Last week, when Patrick drove home from choir practice and backed into the garage, I did something bizarre.
I did not suck the oxygen from the car, offer advice, and shriek “Don’t hit the recycle bin!” Instead, I sat in peaceful silence.
And I inhaled a whiff of the exotic perfume of serenity.
It brought to mind the serenity prayer:
God grant me the serenity to accept the things I cannot change, the courage to change the things I can, and the wisdom to know the difference.

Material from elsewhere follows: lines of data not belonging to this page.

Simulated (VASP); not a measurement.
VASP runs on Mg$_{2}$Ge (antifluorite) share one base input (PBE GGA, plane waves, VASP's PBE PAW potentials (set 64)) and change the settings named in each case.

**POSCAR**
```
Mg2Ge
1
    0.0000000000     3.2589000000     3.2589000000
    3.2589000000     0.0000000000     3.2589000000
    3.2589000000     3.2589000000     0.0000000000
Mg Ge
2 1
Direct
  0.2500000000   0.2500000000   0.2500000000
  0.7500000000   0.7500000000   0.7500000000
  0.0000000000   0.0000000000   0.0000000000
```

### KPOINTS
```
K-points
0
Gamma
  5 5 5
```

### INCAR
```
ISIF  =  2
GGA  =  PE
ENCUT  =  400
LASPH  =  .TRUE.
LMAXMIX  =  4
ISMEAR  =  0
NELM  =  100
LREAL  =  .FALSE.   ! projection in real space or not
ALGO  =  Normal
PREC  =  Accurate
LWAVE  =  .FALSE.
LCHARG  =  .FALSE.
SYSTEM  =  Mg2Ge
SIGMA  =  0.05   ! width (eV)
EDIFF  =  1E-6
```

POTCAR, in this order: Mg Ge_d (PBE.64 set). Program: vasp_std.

Inspired by a snapshot of perfect peace, I made a commitment to encounter more moments of letting go, knowing that others are trustworthy to drive and live without my oversight.
So how did I do?
Situation: We met James and our grandsons at Playland Adventures which provides ‘inflatable fun for everyone.’ I wasn’t concerned about Cameron who is five, but I writhed as I watched my three year old grandson mirror his activity. I winced, “James, do you think we should retrieve Max from the Jousting Arena full of eight year old giants? He scoffed, “Mom, he’s fine. With the second child you surrender, and hope for the best.”
Lesson: He is the parent who must deal with concussions and stitches, and I am the grandmother who worries. This is an example of accepting the ’things I cannot change.’ I felt a wave of nausea, and pulled a Carhartt wool cap over my eyes.
Situation: Patrick microwaved a frozen waffle and I asserted, “Do whatever you want, but I find they are better when you toast them.” He replied with a crispy bite of sarcasm, “Can I? Can I really do what I want?”
Lesson: When I say “Do what you want, but….” I am shifting into ‘over responsibility,’ also known as controlling. I’ve heard self awareness is the first step toward ‘the courage to change the things I can.’ I felt a surge of uneasiness.
Situation: I opened the dishwasher, detected a putrid odor, and added a soiled plate. Three minutes later I saw Patrick putting dishes away and bellowed, “What are you doing? Those aren’t clean!” Patrick shot me an icy glare.
Lesson: My husband, who has keen senses, did not mistake spaghetti-streaked dishes for clean ones. He was tidying up the hand washed dishes that littered the counter, proving that one of us has the ‘wisdom to know the difference.’ I felt a flood of gloom and mumbled an apology.
Situation: Patrick drove me to work and stopped at a green light. I clucked, “The light is green, dear. You can go.” Patrick admonished, “Can you see the cars backed up? When the light turns red, I will be stuck in the middle of a busy intersection with nowhere to go.” I sighed, “I did it again didn’t I?”
Lesson: I am spinning my wheels. I felt a deluge of despair, and heard Patrick mutter, “God grant me the serenity…”
But something happened yesterday that gave me hope for lasting change. From 10 p.m. to 5 a.m. I experienced tranquility. That is, if you don’t count tossing and turning, a bad dream, and two trips to the bathroom.
Have you encountered detours on your pathway to peace of mind? How do you maintain forward motion knowing you are ‘under construction?’